In all the market tumult, stray fruits and vegetables fall to the ground. They don't stay there long. At a small traffic circle down the street, what appears to be a scavengers' market is spread out on the pavement. A woman might be selling a few tomatoes or a couple of potatoes. Presumably, when the items are gone so is the vendor, hopefully with a few extra birr.


We follow the road we have used before to reach the Merkato. This time, we head to the side of an Islamic center and follow a narrow alley. We end up in a poor residential area. Laundry hangs over the street. Picturesque, but we two ferengi are voyeurs here. We pass a very local eatery and a few vendors of note, but by now it is time to head back to Piassa. The Merkato is bigger than both of us.


As we walk to the main cross street we pass a beautiful church within a courtyard. The sanctuary is all locked up, but as at other Orthodox sites, plenty of worshippers throng all around the outside of the building.  Men, women and schoolchildren are raptly involved in individual prayer. Clearly, this is a part of their morning on the way to work or school.
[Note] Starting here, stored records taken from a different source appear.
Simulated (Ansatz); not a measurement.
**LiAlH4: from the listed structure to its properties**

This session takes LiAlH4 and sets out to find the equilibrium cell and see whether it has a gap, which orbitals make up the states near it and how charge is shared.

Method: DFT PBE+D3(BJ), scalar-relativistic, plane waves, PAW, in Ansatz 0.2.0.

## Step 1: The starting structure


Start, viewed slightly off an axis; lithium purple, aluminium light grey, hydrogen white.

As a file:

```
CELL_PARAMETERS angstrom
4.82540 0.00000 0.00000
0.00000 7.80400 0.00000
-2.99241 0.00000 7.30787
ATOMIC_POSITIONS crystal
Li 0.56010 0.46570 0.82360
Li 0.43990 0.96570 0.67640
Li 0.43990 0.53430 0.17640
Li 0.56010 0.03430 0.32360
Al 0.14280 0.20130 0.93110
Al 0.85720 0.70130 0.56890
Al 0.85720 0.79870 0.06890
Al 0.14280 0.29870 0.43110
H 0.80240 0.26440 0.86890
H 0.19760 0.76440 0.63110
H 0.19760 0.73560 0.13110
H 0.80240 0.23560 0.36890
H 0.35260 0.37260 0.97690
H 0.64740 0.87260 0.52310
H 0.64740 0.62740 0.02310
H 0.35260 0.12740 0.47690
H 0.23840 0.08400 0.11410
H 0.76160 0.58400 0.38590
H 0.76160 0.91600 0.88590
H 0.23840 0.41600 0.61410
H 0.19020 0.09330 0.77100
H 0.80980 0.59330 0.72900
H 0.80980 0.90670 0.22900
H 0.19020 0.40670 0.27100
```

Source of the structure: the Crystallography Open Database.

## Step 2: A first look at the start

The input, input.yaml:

On the next street and around the corner are vendors at booths, selling all sorts of religious art and wares.  Carol finds some picture prayer cards and snaps up 10 or so for souvenirs.


Around the block is the entrance to a school - complete with colorful hand drawn murals.  One shows the 4 iconic sights of Ethiopia: Fasiliades' Castle in Gondor; the Blue Nile Falls; St. George Church in Lalibela; and the Aksum Stelae.  We have seen all 4. Yeah for us! There is also a charming depiction of the benefits of education.


On the way back to Piassa, we pass a vendor of toothbrushes (those small sticks of wood you chew on).  We give him 20 birr and take a stack of not quite 20 of them.  They are 1 birr each (we believe), but they cost more in quantity.  Or for us. Go figure.


Soon we are back in the fruit and vegetable market.  Mike sees a mango vendor.  1 kg costs 15 birr (80 cents).  So we now have 6 medium-size mangos for breakfast.  We walk a bit and come to a small bench in front of a not-yet open business.  It's breakfast time for us. 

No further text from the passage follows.